Surprisingly, both boys rose to the occasion, paid attention in class and learned from their mistakes. Now they are getting high marks on their papers which I attribute to their use of metaphor and allusion along with their newly found grammar skills.

It takes a lifetime to pick up poetic knowledge, it takes a semester to pick up grammar.
Things are easier in my life now than when my older boys were small. I can do grammar and continue with our heavy emphasis on Bible, literature, history and poetry but if I had to err, I have concluded that I would err on the poetic side.

Poetic knowledge feeds the soul. It makes you a better writer. It gives you hooks on which to place everything else you learn in life; without those hooks we lose much of what we learn. Poetic knowledge paves the path of wisdom. It helps you relate to other people. It helps you to understand that there are consequences. It makes you look smart.

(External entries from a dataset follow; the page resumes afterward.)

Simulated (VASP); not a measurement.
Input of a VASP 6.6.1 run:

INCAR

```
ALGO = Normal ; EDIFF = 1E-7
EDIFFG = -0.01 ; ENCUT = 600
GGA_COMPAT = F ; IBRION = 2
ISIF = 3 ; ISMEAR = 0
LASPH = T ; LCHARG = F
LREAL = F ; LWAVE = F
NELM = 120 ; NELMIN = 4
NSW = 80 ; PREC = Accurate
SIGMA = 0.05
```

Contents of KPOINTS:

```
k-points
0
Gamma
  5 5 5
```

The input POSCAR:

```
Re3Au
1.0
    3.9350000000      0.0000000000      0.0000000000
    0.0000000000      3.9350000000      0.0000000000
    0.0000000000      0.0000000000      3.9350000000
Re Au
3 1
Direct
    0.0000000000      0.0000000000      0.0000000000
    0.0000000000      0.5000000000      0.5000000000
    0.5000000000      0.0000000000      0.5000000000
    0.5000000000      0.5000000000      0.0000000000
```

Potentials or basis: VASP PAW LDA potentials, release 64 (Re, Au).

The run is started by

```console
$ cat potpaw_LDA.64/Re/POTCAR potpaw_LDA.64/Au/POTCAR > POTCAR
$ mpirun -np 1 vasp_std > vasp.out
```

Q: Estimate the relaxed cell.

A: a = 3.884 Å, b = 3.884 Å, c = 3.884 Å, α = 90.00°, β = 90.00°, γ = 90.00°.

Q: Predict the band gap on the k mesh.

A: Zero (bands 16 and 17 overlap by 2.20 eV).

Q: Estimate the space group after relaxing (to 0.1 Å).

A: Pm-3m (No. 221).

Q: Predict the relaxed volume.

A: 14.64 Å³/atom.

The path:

Our society has replaced poetic knowledge with pop culture. True poetic knowledge is an antidote to pop culture. It even allows you to participate in some forms of pop culture with some level of immunity.

The Bible says that the knowledge of the God is the beginning of wisdom. If you are teaching your children to read and love the Bible and memorize it, you have a head start on poetic knowledge.

This brings me back to my new homeschooling priorities:

Reading & MT (poetic knowledge), Latin, Math & Grammar (skills) but the greatest of these is poetic knowledge.